Where this team really stands a chance to gain some ground is in the starting pitching department. The staff’s best pitcher, Garrett Richards, will be coming back from a gruesome knee injury and if he can make a full recovery, that’s a big bonus. Jered Weaver no longer has the ability to carry a starting rotation and highly compensated #2 starter C.J. Wilson pitched so poorly this season that he’s lucky to still have a job.

The hope is that young pitchers like Hector Santiago, Matt Shoemaker, and others can make a jump next year. Shoemaker came out of nowhere and basically pulled the Angels’ bacon out of the fire, posting a 3.04 ERA in 136 innings. I don’t think Los Angeles should count on getting that kind of performance again, especially if you look at Shoemaker’s minor league numbers. The two seasons prior at Triple-A Salt Lake he managed to post an ERA just north of 5.00. Relying on him as anything more than back of the rotation help would probably be a mistake.
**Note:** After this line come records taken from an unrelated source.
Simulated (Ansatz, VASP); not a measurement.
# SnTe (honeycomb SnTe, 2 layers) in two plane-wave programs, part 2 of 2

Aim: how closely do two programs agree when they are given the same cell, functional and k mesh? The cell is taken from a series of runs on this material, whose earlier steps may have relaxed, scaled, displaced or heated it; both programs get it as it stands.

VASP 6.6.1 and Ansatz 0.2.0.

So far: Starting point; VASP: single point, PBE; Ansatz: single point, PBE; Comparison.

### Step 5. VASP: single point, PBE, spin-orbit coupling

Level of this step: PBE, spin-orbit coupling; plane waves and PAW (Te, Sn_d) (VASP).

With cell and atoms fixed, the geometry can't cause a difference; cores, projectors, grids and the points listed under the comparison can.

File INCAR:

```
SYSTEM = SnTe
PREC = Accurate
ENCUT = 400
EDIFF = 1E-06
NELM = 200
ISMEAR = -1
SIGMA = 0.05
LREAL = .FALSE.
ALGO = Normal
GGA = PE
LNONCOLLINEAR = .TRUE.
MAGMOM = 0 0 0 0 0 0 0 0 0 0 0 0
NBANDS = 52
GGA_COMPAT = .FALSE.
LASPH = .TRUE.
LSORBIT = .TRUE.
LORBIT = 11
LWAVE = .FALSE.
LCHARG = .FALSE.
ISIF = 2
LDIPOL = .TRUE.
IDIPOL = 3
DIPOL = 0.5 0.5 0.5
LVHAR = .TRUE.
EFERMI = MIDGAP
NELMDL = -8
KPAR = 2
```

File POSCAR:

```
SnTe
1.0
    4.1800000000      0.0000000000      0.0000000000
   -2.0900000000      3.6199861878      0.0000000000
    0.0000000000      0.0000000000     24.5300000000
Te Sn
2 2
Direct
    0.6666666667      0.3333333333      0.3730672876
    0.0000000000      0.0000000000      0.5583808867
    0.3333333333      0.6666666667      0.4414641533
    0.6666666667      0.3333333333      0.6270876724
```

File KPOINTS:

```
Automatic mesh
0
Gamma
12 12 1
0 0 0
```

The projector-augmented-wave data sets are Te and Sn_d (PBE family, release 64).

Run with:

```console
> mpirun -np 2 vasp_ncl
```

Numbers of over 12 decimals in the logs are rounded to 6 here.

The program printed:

Instead the Angels should take a look through the bargain bin to see what might be available. Aaron Harang and Ryan Vogelsong should both be available for less than $8 million next year which would be well within Los Angeles’ budget. Either option would offer some quality bottom-of-the-rotation depth that the Angels desperately need. Ground ball maestro Justin Masterson could also be a solid bounce-back candidate after struggling through a rough season in St. Louis. If he can get his control problems corrected (Masterson walked a career-high 4.8 batters per 9), Los Angeles has quality defense up the middle of the diamond which could he use to his advantage.